9. The Cost of Ignorance In this section, we offer some partial estimates of what we call ―the cost of ignorance,‖ or the financial transaction costs incurred by less-informed Americans and the component of these costs particularly related to their lack of financial knowledge. For the purpose of our calculations, we focus exclusively on credit card debt (Table 13).
This calculation of expected costs has two components—the likelihood of and costs of various behaviors. First, we calculate the likelihood of engaging in various credit card behaviors that give rise to explicit fees or financing charges: paying bills late, going over limit, using cash advances and paying the minimum amount only. These likelihoods come directly from our empirical work. We compare consumers with higher versus lower financial knowledge, with the least financially savvy in our population defined as those who judge their financial knowledge equal to 4 or less on our seven point scale. Among cardholders this group comprises 28.7% of the population. For the less knowledgeable, we calculate both the average likelihood of engaging in these behaviors as well as the incremental likelihood of engaging in these behaviors as a function solely of having lower financial skills. The latter estimates come directly from estimates analogous to the ones we show in Table 9. For example, the unconditional likelihood that a cardholder reports incurring at least one over-the-limit charge in the prior year was 5.6%. From our dprobits, even after controlling for income, demographics and other factors, the incremental level of incurring an over-the-limit fee is 1.5%. From these two numbers and the fact that 28.7% of the population are less knowledgeable, we can calculate that the average likelihood of a less financially literate individual incurring at least one over-the-limit fee is 7.1%.

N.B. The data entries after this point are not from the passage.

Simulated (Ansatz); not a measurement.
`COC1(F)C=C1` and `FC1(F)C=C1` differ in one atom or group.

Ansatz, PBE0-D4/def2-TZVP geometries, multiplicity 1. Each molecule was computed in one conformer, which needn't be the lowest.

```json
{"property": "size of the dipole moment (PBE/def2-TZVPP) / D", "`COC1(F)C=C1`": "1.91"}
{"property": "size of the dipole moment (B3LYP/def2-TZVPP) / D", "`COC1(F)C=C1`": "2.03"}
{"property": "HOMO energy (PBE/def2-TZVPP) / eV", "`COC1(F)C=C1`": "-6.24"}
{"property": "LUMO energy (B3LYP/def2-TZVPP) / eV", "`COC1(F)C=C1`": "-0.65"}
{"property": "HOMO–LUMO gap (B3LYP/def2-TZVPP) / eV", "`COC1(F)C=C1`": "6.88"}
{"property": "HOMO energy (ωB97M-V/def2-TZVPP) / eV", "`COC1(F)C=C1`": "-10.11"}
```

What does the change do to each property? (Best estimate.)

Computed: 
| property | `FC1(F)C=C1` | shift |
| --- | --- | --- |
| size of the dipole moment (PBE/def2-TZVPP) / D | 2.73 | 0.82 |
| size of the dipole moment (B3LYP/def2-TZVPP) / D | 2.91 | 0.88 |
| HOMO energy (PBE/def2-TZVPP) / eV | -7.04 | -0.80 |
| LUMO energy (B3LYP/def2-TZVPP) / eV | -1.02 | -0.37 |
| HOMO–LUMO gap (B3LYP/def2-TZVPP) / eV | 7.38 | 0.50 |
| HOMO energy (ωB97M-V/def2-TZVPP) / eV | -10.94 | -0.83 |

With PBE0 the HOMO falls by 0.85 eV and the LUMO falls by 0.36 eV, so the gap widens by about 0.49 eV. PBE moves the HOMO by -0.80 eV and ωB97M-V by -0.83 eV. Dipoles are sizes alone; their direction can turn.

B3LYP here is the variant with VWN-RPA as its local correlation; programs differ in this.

23 The second part of the calculation estimates the costs incurred by the cardholder, conditional on engaging in the particular behavior. For late fees, over-the-limit fees and cash advances, we assume that the individual who admits to these activities has only one of these events per year, which is a very conservative assumption. We estimate the cost per incidence from industry data.
For cardholders who pay only the minimum amount, we estimate the finance charges paid for one year assuming that the cardholder’s balance equals the national average balance (about $6000), stated finance charges equal the national average (14.5% in 2007), and the cardholder makes no additional purchases during the year. Again, we select these assumptions to be conservative. We are not attempting to measure all of the costs of transacting, even with a credit card, as we have not included finance charges for revolvers who pay more than the minimum, charges for non-sufficient-funds, annual fees, or other charges.
As the table shows, these four behaviors minimally account for collective fees of $26.8 billion paid by cardholders. While the less informed account for only 28.7% of the cardholder population, they account for 42%% of these charges, because of their higher likelihood of incurring them. They bear a disproportionate share of the fees associated with these behaviors, in particular, their share of fees is 46% higher than their share of the cardholder population.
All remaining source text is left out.